This is an exercise of the assignment we have:
Suppose $R_1$ and $R_2$ are relations on A. Prove (with a formal proof) or confute (with a counterexample) that if $R_1$ and $R_2$ are symmetric and transitive, then $R_1$ $\cup$ $R_2$ is still symmetric and transitive.
I am not so familiar with relations, so that's why I am asking.
I am supposing that there's a tuple $(x, y) \in R_1 \cup R_2$, which means that $(x, y) \in R_1 \lor (x, y) \in R_2$, so we have a proof of the type $P \lor Q$, then we have to prove $P$ and $Q$.
So we have to 2 cases:
Case 1:
$(x, y) \in R_1$
Since $R_1$ is symmetric, then also $(y, x) \in R_1$
(But I don't know how to continue... Same for the Case 2)
Case 2:
$(x, y) \in R_2$
Symmetric:
Let $(x,y)\in R_1\cup R_2$. Then $(x,y)\in R_1$ or $(x,y)\in R_2$. WLOG, suppose $(x,y)\in R_1$. Now, $R_1$ is symmetric so $(y,x)\in R_1$. Therefore, $(y,x)\in R_1\cup R_2$, so $R_1\cup R_2$ is symmetric.

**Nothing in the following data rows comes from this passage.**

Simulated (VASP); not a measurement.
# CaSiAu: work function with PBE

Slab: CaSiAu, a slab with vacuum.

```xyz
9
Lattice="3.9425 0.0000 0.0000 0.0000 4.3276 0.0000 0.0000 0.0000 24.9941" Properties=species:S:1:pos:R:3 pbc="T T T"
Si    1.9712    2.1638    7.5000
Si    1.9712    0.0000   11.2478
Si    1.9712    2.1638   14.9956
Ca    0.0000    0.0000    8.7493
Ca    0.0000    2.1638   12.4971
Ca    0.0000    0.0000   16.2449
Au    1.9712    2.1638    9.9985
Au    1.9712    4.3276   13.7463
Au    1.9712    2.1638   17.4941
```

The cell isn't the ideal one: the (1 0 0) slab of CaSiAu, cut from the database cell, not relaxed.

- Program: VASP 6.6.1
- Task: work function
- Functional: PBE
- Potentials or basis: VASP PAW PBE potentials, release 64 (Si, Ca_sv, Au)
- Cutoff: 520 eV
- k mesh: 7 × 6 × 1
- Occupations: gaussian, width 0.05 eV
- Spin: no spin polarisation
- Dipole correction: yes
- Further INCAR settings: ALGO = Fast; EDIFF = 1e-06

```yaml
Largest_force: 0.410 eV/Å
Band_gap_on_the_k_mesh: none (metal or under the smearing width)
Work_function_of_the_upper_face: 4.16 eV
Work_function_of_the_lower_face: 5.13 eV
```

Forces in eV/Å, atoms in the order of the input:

Transitive: (disprove by counter-example)
Let set $A=\{1,2,3\}$ and relations on $A$,
\begin{eqnarray*} R_1 &=& \{(1,1),\;(1,2),\;(2,1),\;(2,2)\} \\ R_2 &=& \{(3,3),\;(3,2),\;(2,3),\;(2,2)\} \end{eqnarray*}
It's easy to see $R_1$ and $R_2$ are both symmetric and transitive. Now,
$$R_1\cup R_2 = \{(1,1),\;(1,2),\;(2,1),\;(2,2),\;(3,3),\;(3,2),\;(2,3)\}.$$
We have $(1,2),\;(2,3) \in R_1\cup R_2$ but $(1,3) \notin R_1\cup R_2$. So $R_1\cup R_2$ is not transitive.